OriginChain docs
examples · fts · 6 / 6

6. Multi-field weighted merge

← FTS examples
what this does

Searches the same query across two fields - typically a short, high-signal field like title and a longer body field like description - and produces a single ranked list. Each field is an independent inverted index, so you make two queries and combine the scores in your app with whatever weights you want (e.g. 2.0 × title + 1.0 × description).

when to use it
  • Catalogue / product search where a hit in the title is worth more than a hit in the body.
  • Help-centre search across heading + body.
  • Anywhere you'd reach for "field boosts" in a traditional search engine.
the request

Two POSTs to set up (one per field), two GETs to query, one client-side merge step. The doc_id on both fields is the same row PK so the merge can join on it.

POST /fts/:schema/:field (x2), GET /fts/:schema/:field (x2), then merge
# Step 1: index the same row into two separate fields
curl -X POST "https://$OC_HOST/v1/tenants/$OC_TENANT/fts/shop.products/title" \
  -H "Authorization: Bearer $OC_TOKEN" \
  -H "Content-Type: application/json" \
  -d '{ "doc_id": "p001", "text": "Wireless Headphones - Pro" }'

curl -X POST "https://$OC_HOST/v1/tenants/$OC_TENANT/fts/shop.products/description" \
  -H "Authorization: Bearer $OC_TOKEN" \
  -H "Content-Type: application/json" \
  -d '{ "doc_id": "p001", "text": "Over-ear wireless headphones with noise cancellation." }'

# Step 2: query each field, then merge client-side
curl -G "https://$OC_HOST/v1/tenants/$OC_TENANT/fts/shop.products/title" \
  -H "Authorization: Bearer $OC_TOKEN" \
  --data-urlencode "q=wireless headphones" --data-urlencode "mode=bm25" --data-urlencode "k=20"
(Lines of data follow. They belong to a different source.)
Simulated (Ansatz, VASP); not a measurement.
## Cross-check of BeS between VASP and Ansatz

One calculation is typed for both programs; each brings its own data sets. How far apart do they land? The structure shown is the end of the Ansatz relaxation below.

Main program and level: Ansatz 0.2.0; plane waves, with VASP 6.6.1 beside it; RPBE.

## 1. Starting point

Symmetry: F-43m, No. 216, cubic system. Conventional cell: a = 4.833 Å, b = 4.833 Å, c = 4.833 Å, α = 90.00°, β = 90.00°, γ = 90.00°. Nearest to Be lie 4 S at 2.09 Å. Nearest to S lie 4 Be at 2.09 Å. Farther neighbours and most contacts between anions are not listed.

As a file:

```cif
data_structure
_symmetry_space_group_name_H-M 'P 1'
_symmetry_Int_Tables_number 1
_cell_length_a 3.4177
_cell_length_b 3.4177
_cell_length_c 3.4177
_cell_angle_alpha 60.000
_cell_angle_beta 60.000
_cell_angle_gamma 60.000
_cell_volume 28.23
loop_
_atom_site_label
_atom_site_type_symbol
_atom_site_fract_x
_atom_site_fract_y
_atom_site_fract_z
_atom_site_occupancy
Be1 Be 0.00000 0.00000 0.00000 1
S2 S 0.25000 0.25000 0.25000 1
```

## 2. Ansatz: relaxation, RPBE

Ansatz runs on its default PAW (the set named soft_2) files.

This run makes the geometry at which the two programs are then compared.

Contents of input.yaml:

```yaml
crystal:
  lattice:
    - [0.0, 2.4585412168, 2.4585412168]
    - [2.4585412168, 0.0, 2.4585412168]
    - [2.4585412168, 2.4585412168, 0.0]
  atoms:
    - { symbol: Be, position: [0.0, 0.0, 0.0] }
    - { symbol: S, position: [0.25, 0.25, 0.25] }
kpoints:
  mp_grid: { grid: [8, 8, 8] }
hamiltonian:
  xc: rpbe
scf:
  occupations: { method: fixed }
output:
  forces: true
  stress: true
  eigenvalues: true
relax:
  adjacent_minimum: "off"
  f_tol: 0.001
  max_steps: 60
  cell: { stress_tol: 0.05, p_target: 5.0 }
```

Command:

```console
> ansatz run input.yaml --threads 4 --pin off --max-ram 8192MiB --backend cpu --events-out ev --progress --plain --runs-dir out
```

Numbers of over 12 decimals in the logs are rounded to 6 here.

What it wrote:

curl -G "https://$OC_HOST/v1/tenants/$OC_TENANT/fts/shop.products/description" \
  -H "Authorization: Bearer $OC_TOKEN" \
  --data-urlencode "q=wireless headphones" --data-urlencode "mode=bm25" --data-urlencode "k=20"
what you get back
// merged, sorted client-side
[
  { "doc_id": "p001", "score": 28.92 },   // strong title + description hit
  { "doc_id": "p027", "score": 14.50 },   // description-only hit
  { "doc_id": "p014", "score":  9.10 }
]
how it works
  • Each field has its own inverted index and its own document statistics. BM25 on title is computed only against other titles - so a match in a 4-word title scores very high.
  • The two result sets share the doc_id namespace because you used the same PK on both POSTs.
  • You merge by summing weighted scores per doc_id. Docs that match in both fields naturally float to the top; docs that match in only one are still present but with their single-field score.
common mistakes
  • Trying to do the merge server-side. There is no multi-field query mode - merging is your app's responsibility. That's deliberate: it keeps the weights tunable without redeploying.
  • Concatenating fields into one big text blob. You lose the field-level statistics that make title boost work in the first place. Keep them separate.
  • Using too small a k. If a doc only matches one field, it must be inside that field's top-k to appear in the merge. Pull a larger k per field than you intend to surface.
  • Using different doc_ids across fields. The merge joins on doc_id. Use the row's primary key on every field's POST or the merge will silently produce nonsense.